Exploring the Crisis of Unsheltered Homelessness

Each night, nearly 200,000 Americans sleep outside or in a place not meant for human habitation, like an abandoned building, a park, or a car. Between 2015 and 2017, this population of people experiencing unsheltered homelessness jumped by almost 20,000. And while this represents only one-third of all people experiencing homelessness, it remains the most visible face of homelessness.

This issue is of increasing concern to many communities — often dominating news cycles and public debate about homelessness. As more towns and cities have witnessed an increase in tent communities and public encampments, there is greater urgency to address the issue.

That’s why the Alliance is launching the Unsheltered blog series, which will explore trends, data, and interventions related to unsheltered homelessness.

Where is Unsheltered Homelessness on the Rise?

Between 2015 and 2017, 56 percent of communities reported an increase in unsheltered homelessness. Most of the largest increases were reported in Western states: Hawaii, Nevada, and states along the West Coast have the highest rates of unsheltered homelessness. In fact, California and Washington together account for more than half of all people sleeping unsheltered in the country.

What’s the Context for This Crisis?

Despite recent increases, it is important to note that unsheltered homelessness is actually down 25 percent nationally since 2007. In fact, the rise in unsheltered homelessness is driven largely by people living in just 11 cities. Alongside the list of communities that reported increases is a list nearly as long with communities that reported decreases.

Full results of 2018 Point in Time counts are not available yet, but early reports show that unsheltered homelessness has decreased in hotspots like San Diego County, Los Angeles County, Hawaii, and Las Vegas.

Who Experiences Unsheltered Homelessness?

A typical person sleeping unsheltered is a single, adult, White male. However, unaccompanied youth are also overrepresented among the unsheltered population.

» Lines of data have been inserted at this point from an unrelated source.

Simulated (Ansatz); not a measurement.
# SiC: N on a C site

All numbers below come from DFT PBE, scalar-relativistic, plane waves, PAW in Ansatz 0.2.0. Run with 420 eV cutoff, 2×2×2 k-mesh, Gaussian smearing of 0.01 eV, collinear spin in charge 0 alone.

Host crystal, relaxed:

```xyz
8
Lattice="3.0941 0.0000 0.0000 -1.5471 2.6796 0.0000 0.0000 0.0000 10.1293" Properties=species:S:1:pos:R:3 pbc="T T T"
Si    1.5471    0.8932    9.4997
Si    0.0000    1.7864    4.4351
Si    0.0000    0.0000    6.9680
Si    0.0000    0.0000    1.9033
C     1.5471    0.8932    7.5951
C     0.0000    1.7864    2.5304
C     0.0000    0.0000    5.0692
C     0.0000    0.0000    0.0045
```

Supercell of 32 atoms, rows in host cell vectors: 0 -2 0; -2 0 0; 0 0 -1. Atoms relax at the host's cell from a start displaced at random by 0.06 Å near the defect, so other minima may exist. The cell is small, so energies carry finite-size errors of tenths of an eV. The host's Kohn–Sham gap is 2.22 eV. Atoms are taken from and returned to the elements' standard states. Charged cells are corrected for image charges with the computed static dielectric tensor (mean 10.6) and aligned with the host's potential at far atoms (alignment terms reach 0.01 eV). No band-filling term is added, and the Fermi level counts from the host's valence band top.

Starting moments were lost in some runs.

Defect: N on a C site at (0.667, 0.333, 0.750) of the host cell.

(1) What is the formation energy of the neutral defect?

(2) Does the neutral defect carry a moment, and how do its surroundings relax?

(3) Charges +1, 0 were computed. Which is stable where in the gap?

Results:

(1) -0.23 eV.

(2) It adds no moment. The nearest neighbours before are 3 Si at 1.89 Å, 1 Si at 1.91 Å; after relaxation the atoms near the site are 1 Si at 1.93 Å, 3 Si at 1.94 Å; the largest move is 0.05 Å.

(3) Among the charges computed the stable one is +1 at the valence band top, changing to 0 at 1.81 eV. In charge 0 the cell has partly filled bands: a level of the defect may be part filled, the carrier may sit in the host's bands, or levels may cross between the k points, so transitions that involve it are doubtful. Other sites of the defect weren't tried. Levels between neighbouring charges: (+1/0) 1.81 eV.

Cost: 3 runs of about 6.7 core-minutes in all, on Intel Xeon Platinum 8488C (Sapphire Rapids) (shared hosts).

Although most people who are unsheltered are not chronically homeless, most people who are chronically homeless are unsheltered. As a result, people who are unsheltered tend to have greater vulnerabilities such as longer histories of homelessness and higher rates of behavioral health challenges. People sleeping unsheltered are also exposed to increased health and safety vulnerabilities, including increased involvement with the criminal justice system.

What Causes People to Sleep Outside?

While there are several factors that contribute to unsheltered homelessness, the primary driver is a lack of affordable housing.

Every state in the nation is currently experiencing this crisis. The newly-released Out of Reach 2018 report by the National Low Income Housing Coalition draws a striking context:

“In no state, metropolitan area, or county can a worker earning the federal minimum wage or prevailing state minimum wage afford a two-bedroom rental home at fair market rent by working a standard 40-hour week.”

A recent analysis published in the UCLA Anderson Forecast explored this phenomenon in the state of California — a state that is feeling this crisis, and the rise in unsheltered homelessness, particularly acutely. It found a strong correlation between higher median rent and home prices and more people living on the streets or in shelters.

While there are other factors to consider, including shelter capacity, low-barrier access to services, and knowledge of the resources available to people experiencing homelessness, the primary factor is housing.

How Can Cities Solve Unsheltered Homelessness?

Any durable solution to unsheltered homelessness must address the immediate crisis while also building long-term affordable housing capacity.

The reality is that there are no simple solutions. To address the immediate needs of people living outside, communities should continue to evaluate their shelter capacity and policies, and to invest in proven programs like rapid re-housing and permanent supportive housing. Communities can also make progress by scaling up street outreach to build connections and better understand the needs of people living without shelter — needs that could include not only shelter, but income, employment, housing, and other services. An important part of this approach is building systems that are data-driven and coordinated.

Of course, any solution must also include a robust commitment to building and preserving affordable housing for low-income residents.

What Do We Know?

We know that there are evidence-based solutions that end homelessness.

For example, we know that Housing First works. We know that permanent supportive housing and rapid re-housing can stabilize people back into housing.

Critical services such as health care, connection to mainstream benefits, employment services, and mental health services are also vital tools for helping previously unsheltered individuals remain stably housed.

The experience of unsheltered homelessness can be vastly different for individuals, families, and for people living in large encampments in cities like Los Angeles and Seattle. Programs intended to end unsheltered homelessness should be tailored to effectively serve each of these populations.

What Do We Still Need to Learn?

There is much more we need to learn in order to comprehensively address unsheltered homelessness. We need a better baseline understanding of this population: how many are employed, and how many have additional vulnerabilities such as mental health needs or opioid use disorders.

We need to better understand the experiences of people living unsheltered: how did they become homeless, how long do they stay unsheltered, how do they exit homelessness, and how often do they return to homelessness?

We need to know more about people who are unsheltered and not engaging in the homeless services system, whether by choice, lack of knowledge, or because the system isn’t accomodating their needs.

We need to know more about encampments — their variety, their development, and the impact of interventions such as sanctioning or clearing them.

Finally, we need to learn which outreach strategies are most effective for connecting people directly to income and housing, and for helping them navigate existing services.

What Comes Next?

The homelessness community does not have all the answers yet, but we are working with our partners to build this knowledge. We will be exploring the subject of unsheltered homelessness from various angles over the coming months. In this blog series, we look forward to sharing our insights.